More than a dozen U.S. states were under air-quality alerts on Wednesday as smoke from hundreds of Canadian wildfires wafted south, casting a dull gray pallor over city skylines and prompting officials to urge residents to remain indoors.
Health officials from Vermont to South Carolina along the East Coast, as well as in Ohio and Kansas in the Midwest, urged millions of residents to limit their time outdoors, warning that fine particulates in the atmosphere could make breathing difficult and pose health risks.
The U.S. National Weather Service issued quality air alerts from New England to South Carolina.
“Wearing a mask may help limit irritation for those suffering from respiratory illnesses,” the agency’s Washington, D.C.-area office wrote on Twitter. “More smoke expected Thursday & Friday.”
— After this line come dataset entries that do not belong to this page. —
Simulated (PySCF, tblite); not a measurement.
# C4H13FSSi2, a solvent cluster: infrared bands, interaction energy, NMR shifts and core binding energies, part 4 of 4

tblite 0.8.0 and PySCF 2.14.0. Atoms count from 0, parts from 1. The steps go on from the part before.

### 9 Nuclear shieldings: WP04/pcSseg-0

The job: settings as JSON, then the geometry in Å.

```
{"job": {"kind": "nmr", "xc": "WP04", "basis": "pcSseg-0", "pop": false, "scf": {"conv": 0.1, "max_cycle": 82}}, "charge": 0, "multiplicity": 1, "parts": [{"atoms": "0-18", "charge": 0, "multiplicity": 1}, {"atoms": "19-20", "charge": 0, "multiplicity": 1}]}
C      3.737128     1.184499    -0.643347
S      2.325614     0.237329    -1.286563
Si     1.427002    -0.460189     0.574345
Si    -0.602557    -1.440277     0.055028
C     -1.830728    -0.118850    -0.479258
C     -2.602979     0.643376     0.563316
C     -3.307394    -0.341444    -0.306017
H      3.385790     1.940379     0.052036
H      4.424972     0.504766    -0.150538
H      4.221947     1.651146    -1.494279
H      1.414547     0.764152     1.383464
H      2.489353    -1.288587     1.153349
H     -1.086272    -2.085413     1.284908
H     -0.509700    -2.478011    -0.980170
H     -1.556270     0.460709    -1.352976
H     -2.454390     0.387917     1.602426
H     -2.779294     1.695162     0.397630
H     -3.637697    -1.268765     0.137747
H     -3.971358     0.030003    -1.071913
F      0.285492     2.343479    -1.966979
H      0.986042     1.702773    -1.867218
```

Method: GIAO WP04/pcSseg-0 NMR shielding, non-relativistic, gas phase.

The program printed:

Schools up and down the East Coast canceled outdoor activities, including sports practices, field trips and recesses, to protect students from the haze.
In Bethesda, Maryland, a high school moved its graduation ceremony indoors, while a Brooklyn, New York, elementary school postponed its “Spring Fling” dance party. A school in Montclair, New Jersey, called off a fifth-grade trip to a Six Flags amusement park.
New York City’s public schools were open for class, although outdoor events and activities, including a middle school graduation, were canceled, postponed or moved indoors.
The smoke is crossing the U.S. northern border from Canada, where wildfire season got off to an unusually early and intense start due to persistent warm and dry conditions. Canada is on track for its worst-ever wildfire season.
The skies above New York and many other North American cities were a uniform gray, and the air smelled like burning wood. In many places, the early morning sun appeared as a small glowing orange disc. New York City’s skyscrapers, which can be seen for miles away on a clear day, were rendered nearly invisible.
As of Wednesday morning, New York had the second-worst air quality in world, according to a ranking of major cities by Swiss air quality technology company IQAir, with Delhi, India’s smog-plagued capital city, topping the list.
Rochester, New York, near the Canadian border, had the worst air quality in the country, according to IQAir, while six towns along Maryland’s Eastern Shore and Delaware were ranked in the bottom 10 for air quality.
Wildfire smoke has been linked with higher rates of heart attacks and strokes, increases in emergency room visits for asthma and other respiratory conditions, and eye irritation, itchy skin and rashes, among other problems.
A Home Depot in Manhattan sold out of air purifiers and masks as residents scrambled to protect themselves from the hazy conditions.
“This is an unprecedented event in our city and New Yorkers must take precaution,” New York City Mayor Eric Adams said.
Canadian authorities on Wednesday issued a starker air-quality warning for the residents of the country’s financial capital Toronto due to several raging wildfires that have burned through a record area this year.
While wildfires are common in Canada’s West, there are blazes in nearly all of the country’s 10 provinces and territories, with Quebec the worst affected at present.
About 3.3 million hectares have already burned – some 13 times the 10-year average – and more than 120,000 people have been at least temporarily forced out of their homes.